Since 1915 we have known (or should have known) that the reason things fall in gravitational fields (the only reason things fall in our low velocity day to day world), is that the closer you are to the ground the more slowly time proceeds. The higher up you are the faster time flows. Your feet are marching into the future more slowly than your head. That’s what keeps them on the ground.
Einstein first grappled with this in 1907 and later tagged it gravitational time dilation (enlargement). Like the dilated eyes you might experience when engaged in certain recreational activities. This is commonly understood to mean that as gravity intensifies closer to the source it slows clocks down – so a second gets bigger. The difference in time rates at different heights produces gravitational attraction.

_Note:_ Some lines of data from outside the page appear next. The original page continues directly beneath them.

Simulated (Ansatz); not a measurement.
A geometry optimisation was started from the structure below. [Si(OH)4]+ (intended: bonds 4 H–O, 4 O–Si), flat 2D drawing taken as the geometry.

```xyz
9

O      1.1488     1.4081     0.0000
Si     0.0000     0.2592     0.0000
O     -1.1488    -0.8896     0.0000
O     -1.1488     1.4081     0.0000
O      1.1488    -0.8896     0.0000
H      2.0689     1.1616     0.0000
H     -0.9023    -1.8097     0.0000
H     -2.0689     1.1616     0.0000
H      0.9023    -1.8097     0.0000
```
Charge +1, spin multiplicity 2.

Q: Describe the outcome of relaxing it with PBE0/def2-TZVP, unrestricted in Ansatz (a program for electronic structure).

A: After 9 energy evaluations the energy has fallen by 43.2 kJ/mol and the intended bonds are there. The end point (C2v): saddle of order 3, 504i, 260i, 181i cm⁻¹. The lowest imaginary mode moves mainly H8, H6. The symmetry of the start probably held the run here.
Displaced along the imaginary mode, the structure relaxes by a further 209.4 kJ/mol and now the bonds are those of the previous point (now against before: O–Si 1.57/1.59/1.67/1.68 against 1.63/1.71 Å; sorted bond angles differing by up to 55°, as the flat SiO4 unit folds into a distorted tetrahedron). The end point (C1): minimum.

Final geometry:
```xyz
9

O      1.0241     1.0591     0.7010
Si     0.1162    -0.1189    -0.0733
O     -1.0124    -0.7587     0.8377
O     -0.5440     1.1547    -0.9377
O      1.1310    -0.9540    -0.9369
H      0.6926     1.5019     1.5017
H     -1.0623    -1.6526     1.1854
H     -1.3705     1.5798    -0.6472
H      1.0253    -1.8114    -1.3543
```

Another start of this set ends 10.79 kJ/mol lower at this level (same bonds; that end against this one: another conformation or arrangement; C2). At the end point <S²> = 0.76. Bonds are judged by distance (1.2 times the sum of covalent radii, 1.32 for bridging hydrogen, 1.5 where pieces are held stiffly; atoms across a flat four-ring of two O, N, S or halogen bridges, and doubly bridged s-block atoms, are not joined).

So that is the punchline. Often discussions of general relativity – Einstein’s gravity theory - gallop breathlessly into the moments after the big bang or neutron stars or the incomprehensible interiors of black holes but tonight we are investigating the time warp that is our day to day lives.
To get our arms around this we will spend the rest of the evening covering the following
1.) How would time dilation cause things to fall?
2.) The evidence for time dilation.
3.) Einstein’s near miss with reputational disaster because he was confused about space.
The above is a spacetime diagram. Two dimensions – one space and one time. No room for any additional dimensions on this slide. This curve is the same as this apple dropping. Doesn’t look like a curve here in the real world but it does on the screen. How come? Because I’ve turned time into a fake space dimension. I could throw the ball and then it would track a second space dimension, length, at a steady rate with the flow of time, and so you would see the curve in real life. But we are going to stick with the simple drop to expose something hidden in the world.
On the chart, down is down and across is the passage of time. The bend in the line is the acceleration: 32 feet per second per second. In free fall you are locally weightless. It’s just like an orbit except in that case you keep missing the Earth. As Douglas Adams said,” “It's not the fall that kills you; it's the sudden stop at the end.”
Now there is something off with this picture because I have time flowing at a certain rate down here but, as I mentioned, it’s different at different heights.
So let’s illustrate a gradient and put a grid over it:
Each one of these purple lines represents a slightly different rate of time flow. They are elements of a continuous gradient illustrated by the deepening background color as you descend. The green line that diverges from the gold vertical shows the passage of one second at different heights. Why would that cause the curve? Before the stem snaps that apple is traveling parallel to those lines. When it’s freed up why the curve? Let’s discuss a few meat and potatoes physical analogies from everyday life.
If you are pushing a lawn mower and it hits the border between the grass and the concrete at an angle so that the left wheel goes to the concrete while the right is on the grass – what does the lawn mower do? It turns towards the grass. A differential in the speed of the left and right flanks causes a change in direction towards the retarded flank.
Tanks and bulldozers steer by adjusting the relative speeds of the right and left tracks accordingly.
Light curves in a lens or glass of water or prism because of the difference in light speed in water or glass as opposed to air.
Imagine a group of ice skaters skating forward in a row, arms locked in the fashion of a chorus line. They are all trained to put the identical effort so that the line stays straight and goes straight ahead. Now they come upon a stretch of ice which is a slush gradient. The further you are to the right (as they are facing) the more slushy the ice. Because they are all trained to make equal effort, what happens to the direction of travel? The line inexorably starts curving right. So goes the apple.
This is why things fall. This is what we experience as the force of gravity. This is the pressure on your seats.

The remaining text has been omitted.